February 19, 2019
The San Francisco Symphony program that was played and conducted by the distinguished pianist András Schiff last weekend at Davies Hall featured music of Bach and Mendelssohn, contrasting works by two composers separated by almost exactly a century.
The program had the potential to illuminate the relationship between these two composers — both fascinated by counterpoint, both committed to a music of Lutheran worship, both expert keyboard players themselves, both astonishingly prolific, and both working in Leipzig.
The music was performed with skill and commitment. But the two halves of the program (the first, Bach; the second, Mendelssohn) seemed incompatible, and the connections between the two remained largely unexplored.
The Bach section opened with two keyboard concerti originally intended for the harpsichord, but here performed by András Schiff on the piano, as he gently and effectively conducted a small string ensemble. Schiff is widely known as one of the greatest interpreters of Bach on the piano, and his playing was, as expected, masterful in conception and execution.
He led off with the sunny D Major Concerto (No. 3, BWV 1054), following it immediately with the less well-known but perhaps more complex Concerto No. 4 in A (BWV 1055). Schiff brought energy, intelligence, and vigor to the keyboard solos, articulating Bach’s fluent, exuberant lines on a Bösendorfer piano with a rich, viola-like timbre.
The Keyboard Concertos, like the Orchestral Suite No. 3, BWV 1068 in D major, that followed them, show Bach in his civilian clothes, as it were; they are vivaciously secular, written not for Leipzig’s Thomaskirche, but for the nearby gathering spot of Zimmerman’s coffee house. The concertos’ dazzling virtuosity, the orchestral suite’s vivacity, with its three high trumpet parts, the galanterie of its courtly dance movements, and the overall intimacy and nuance of these brief masterpieces are not Bach in his grand style, but at his most accessible.
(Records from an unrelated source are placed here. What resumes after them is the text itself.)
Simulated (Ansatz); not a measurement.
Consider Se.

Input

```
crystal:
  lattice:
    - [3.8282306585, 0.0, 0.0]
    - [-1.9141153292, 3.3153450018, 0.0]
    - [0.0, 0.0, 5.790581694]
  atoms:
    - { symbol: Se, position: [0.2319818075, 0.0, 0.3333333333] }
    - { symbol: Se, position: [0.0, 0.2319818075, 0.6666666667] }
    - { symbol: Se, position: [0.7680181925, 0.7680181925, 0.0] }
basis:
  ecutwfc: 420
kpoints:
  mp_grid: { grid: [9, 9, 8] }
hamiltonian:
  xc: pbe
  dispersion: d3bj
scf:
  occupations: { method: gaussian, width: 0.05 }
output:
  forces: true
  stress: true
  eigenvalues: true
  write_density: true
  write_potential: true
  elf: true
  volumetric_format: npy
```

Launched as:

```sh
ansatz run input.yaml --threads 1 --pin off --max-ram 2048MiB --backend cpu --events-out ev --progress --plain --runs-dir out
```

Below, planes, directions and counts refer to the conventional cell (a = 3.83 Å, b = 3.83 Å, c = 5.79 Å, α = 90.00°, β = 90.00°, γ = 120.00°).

These gemütlich pieces are a far cry from the monumental assertiveness of the St. Matthew Passion or the B Minor Mass, or the intense soul-searching of a cantata like BWV 12, Weinen, Klagen, Sorgen, Zagen (Weeping, Lamenting, Worrying, Fearing). Yet it is that monumental Bach, not the Bach of the coffee-house concerti, that Mendelssohn must have had in mind when in 1840 he composed the earnest Lobgesang (Song of Praise), which constituted the second half of the symphony program.
Lobgesang (Opus 52) is clearly intended to rival not only the monumental works of Bach but also Beethoven’s Ninth, that great bugbear of the 19th century. Like the Ninth, Lobgesang — eventually but wrongly labeled as Mendelssohn’s “Second Symphony” — consists of three long orchestral movements followed by an extended and eclectic finale for soloists, chorus, and orchestra. Unlike Beethoven’s honoring of the pagan “Joy,” Mendelssohn’s praise is explicitly and resolutely religious, a celebration of the majesty of the Judaeo-Christian God.
The orchestra played its heart out in Lobegesang. The trombones were in their glory, opening the piece with a stalwart and resolute (if somewhat tedious) theme; the string sections lived up to Mendelssohn’s daunting demands for octave-leaping arpeggiations; and the winds, especially the clarinet at key transition moments, never faltered. The chorus was magnificently grand (though, in the strange architecture of Davies Hall, far removed from orchestra, conductor, and most of the audience). The soloists beautifully met Mendelssohn’s high-octane demands (tenor Michael Jankosky was especially powerful in his evocation of the anguish of death).
And yet, Lobgesang fell flat. Why? Partly because it pretends to a seriousness that it does not earn. Late in the piece, we are told of the sorrows of death, but, both vocally and musically, this dark side of faith has been absent through the earlier sections of the piece. Beethoven, on the other hand, makes us believe in the power of Joy by preceding his “Ode to Joy” with three complex and powerful orchestral movements, and tells us unmistakably what it is to be without joy.
Mendelssohn wants to tell a story of redemption through faith, but neither the text nor the music manages to tell us what we are being redeemed from. The famous chorale that marks the midpoint of the finale, “Nun danket alle Gott” (Now thank we all our God), comes with little sense of what it is we are thanking God for.
Perhaps a Bach cantata as the first half of the program might have helped us see more of what Mendelssohn had in mind. But, in contrast to the sprightly secular Bach of the first half, Lobgesang came off as obsessive in its faith and single-minded in its aesthetic.
A further problem is that the Mendelssohn piece is so very long, some 70 minutes. Programming a concert with such a piece suggests taking a delicate approach to what precedes it. In this case, the approach was heavy-handed, as the first half alone lasted some 65 minutes, making for a concert of over two and a half hours. Wonderful as Bach and András Schiff are, we did not need two keyboard concertos and an orchestral suite, lengthened even further by the long delay of moving the piano between the concertos and the suite.
Issues of programming like these need to be anticipated by the Symphony, in the interests of concertgoers and artists alike. If we are to consider reviving a piece like Lobgesang (and I for one am grateful for the chance to hear it), the program should be constructed in a way to let us listen to it with fresh and informed ears.